Ban Ki-moon, former secretary-general of the United National, has had a thought. It is, unfortunately, not a good one. Acknowledging that the Oslo Accords are a failure (true), he then posits two things.
First, that the Israelis and Palestinians must recognize “the fundamental asymmetry between [them]. This is not a conflict between equals that can be resolved through bilateral negotiations, confidence-building measures or mutual sequencing of steps—the traditional conflict-resolution tools.” (Both untrue and true.)
Second, the negotiation failure is because “Israel has pursued a policy of incremental de facto annexation in the territories it has occupied since 1967, to the point where the prospect of a two-state solution has all but vanished.” (Just untrue.)
It is not a “conflict between equals,” but it is true that “confidence-building” and so forth will not work—because the Palestinians remain in a self-avowed state of war with Israel. It is the last remnant of the pan-Arab war against the Jewish state that began before 1948 and is now slowly resolving as follows: “Termination of all claims or states of belligerency and respect for and acknowledgment of the sovereignty, territorial integrity and political independence of every State in the area and their right to live in peace within secure and recognized boundaries free from threats or acts of force.”
Those words should sound familiar to Ban because they are from UN Resolution 242, adopted in the wake of 1967’s Six Day War. Starting with Egypt and Jordan, followed by the Sunni Gulf states, then Sudan and Morocco openly as well as other Arab and African countries quietly, the normalization movement represents precisely the “new approach” Ban seeks.
Countries that benefit from the new arrangement have been making it clear to the Palestinians that both Hamas and Fatah provide their own impediments to pan-Arab support. Nowhere does Ban mention that corruption and repression of their own people—as well as ongoing incitement to violence against Jews and “pay for slay” payments to convicted terrorists—have rendered the Palestinians unacceptable interlocutors to everyone in the region.
Notice that the countries that haven’t moved in toward Israel are precisely those decimated by Iran over the past two decades: Iraq, Syria and Lebanon (plus, of course, Hamas). Maybe, just maybe, Iran is part of the problem—but its various malign machinations receive no mention from Ban.
There is a clause in UN Res. 242 that requires “withdrawal of Israeli armed forces from territories occupied in the recent [1967] conflict.” (Note: not all the territories.) Under the terms of the Camp David Accords, Anwar Sadat expressly rejected retaking Gaza and Israel withdrew from the entire Sinai—more than 90 percent of the territory occupied after the 1967 conflict. Leading U.S. negotiator Eugene V. Rostow to say that Israel had complied with UN Res. 242 whether it eventually returned “all, some or none of the remaining territory.”

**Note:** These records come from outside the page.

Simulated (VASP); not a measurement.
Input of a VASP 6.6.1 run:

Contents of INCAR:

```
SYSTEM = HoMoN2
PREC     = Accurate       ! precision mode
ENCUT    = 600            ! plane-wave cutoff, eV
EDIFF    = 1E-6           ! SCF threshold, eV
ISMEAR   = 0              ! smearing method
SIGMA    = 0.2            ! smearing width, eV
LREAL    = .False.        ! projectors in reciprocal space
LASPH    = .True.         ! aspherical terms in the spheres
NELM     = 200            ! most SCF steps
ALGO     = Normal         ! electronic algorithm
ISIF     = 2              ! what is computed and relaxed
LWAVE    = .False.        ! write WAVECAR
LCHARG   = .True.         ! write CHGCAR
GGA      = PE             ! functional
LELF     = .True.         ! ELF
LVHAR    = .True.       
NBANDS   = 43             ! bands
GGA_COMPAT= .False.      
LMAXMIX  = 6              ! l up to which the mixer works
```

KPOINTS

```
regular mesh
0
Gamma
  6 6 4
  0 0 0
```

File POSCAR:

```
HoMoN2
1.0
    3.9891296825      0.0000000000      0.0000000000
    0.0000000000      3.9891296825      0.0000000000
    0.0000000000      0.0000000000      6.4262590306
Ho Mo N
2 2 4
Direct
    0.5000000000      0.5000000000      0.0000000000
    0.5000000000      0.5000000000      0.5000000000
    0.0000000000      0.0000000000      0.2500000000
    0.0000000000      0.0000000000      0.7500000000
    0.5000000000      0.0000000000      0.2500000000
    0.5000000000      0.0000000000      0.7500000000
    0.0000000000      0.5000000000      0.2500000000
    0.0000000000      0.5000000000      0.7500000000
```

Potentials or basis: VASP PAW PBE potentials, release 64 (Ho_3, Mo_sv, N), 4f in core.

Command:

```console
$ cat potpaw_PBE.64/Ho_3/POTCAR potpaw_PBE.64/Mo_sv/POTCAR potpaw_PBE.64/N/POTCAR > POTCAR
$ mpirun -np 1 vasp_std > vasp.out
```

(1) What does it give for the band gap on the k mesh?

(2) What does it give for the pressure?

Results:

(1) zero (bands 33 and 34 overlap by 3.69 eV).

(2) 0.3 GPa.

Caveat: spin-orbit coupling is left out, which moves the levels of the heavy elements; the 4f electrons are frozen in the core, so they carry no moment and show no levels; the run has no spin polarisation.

Rostow later added: “For reasons that remain compelling, 242 prescribes that Israel is under no obligation to withdraw from the West Bank or the Gaza Strip until Jordan makes peace.”
And even when Jordan did make peace decades later, the relevant treaty did not demand a return to Jordan of the “territories occupied in the recent conflict” because (a) Jordan did not want them, given its already-delicate population balance between Palestinians and East Bankers living together under a Hashemite king; and (b) Jordan’s 1949 occupation and 1950 annexation of the territory was illegal. Ban might recall that only two UN member states recognized the Jordanian occupation: Britain and Pakistan.
So, who in Ban’s mind should get the disputed territory? The PLO? The organization was established in 1964 (before there were any Israel-administered territories) to overthrow the king of Jordan. In 1970, the PLO and PFLP had an uprising in Jordan, during which the king’s forces killed up to 15,000 Palestinian militants and civilians. Swaths of Palestinian towns and refugee camps, where the PLO had amassed weapons, were leveled. Jordan requested a show of force from the Israeli air force against Syria. Israel responded, earning the appreciation of Jordan’s King Hussein. But giving the PLO a state bordering Jordan would have been a clear recipe for disaster.
The Oslo Accords were an attempt to change the thinking, a desire Ban claims to share. Oslo attempted to create a purely interim step—it nowhere mentioned a Palestinian state, nor did it necessarily envision one. The “two-state solution” certainly isn’t in there. And today, there are three governing bodies in the space between the Jordan River and the Mediterranean Sea: Hamas, the Palestinian Authority (PA) and Israel. Which one will disappear to achieve two states?
Hamas and the PA agree that Israel has to go; Israel demurs. It is generally assumed that Gaza and the West Bank territory would conjoin and become a single PA-controlled governing entity. Well, May’s Hamas rocket war against Israel was, in no small part, intended to prove to Palestinians that Hamas is the more vigorous party and the one more likely to get rid of Israel than the PA. Hamas asserted its position in Jerusalem, including on the Temple Mount—long the purview of the PA. What if there were Palestinian elections and Hamas won? That is precisely what led PA President Mahmoud Abbas to cancel the recent scheduled election.
Finally, Ban errs in his conclusion: “An end to the [Israeli] occupation must remain the primary goal.”
The primary goal is a secure and recognized Israel, and the forward-looking states of the region are on their way to providing that. A secondary, though less realistic, goal is for the Palestinians to achieve a government that doesn’t threaten its own—or other—people. And third might be to rescue the northern tier of Arab states from Iranian influence.
A little help from the Ban Ki-moons of the world would be nice.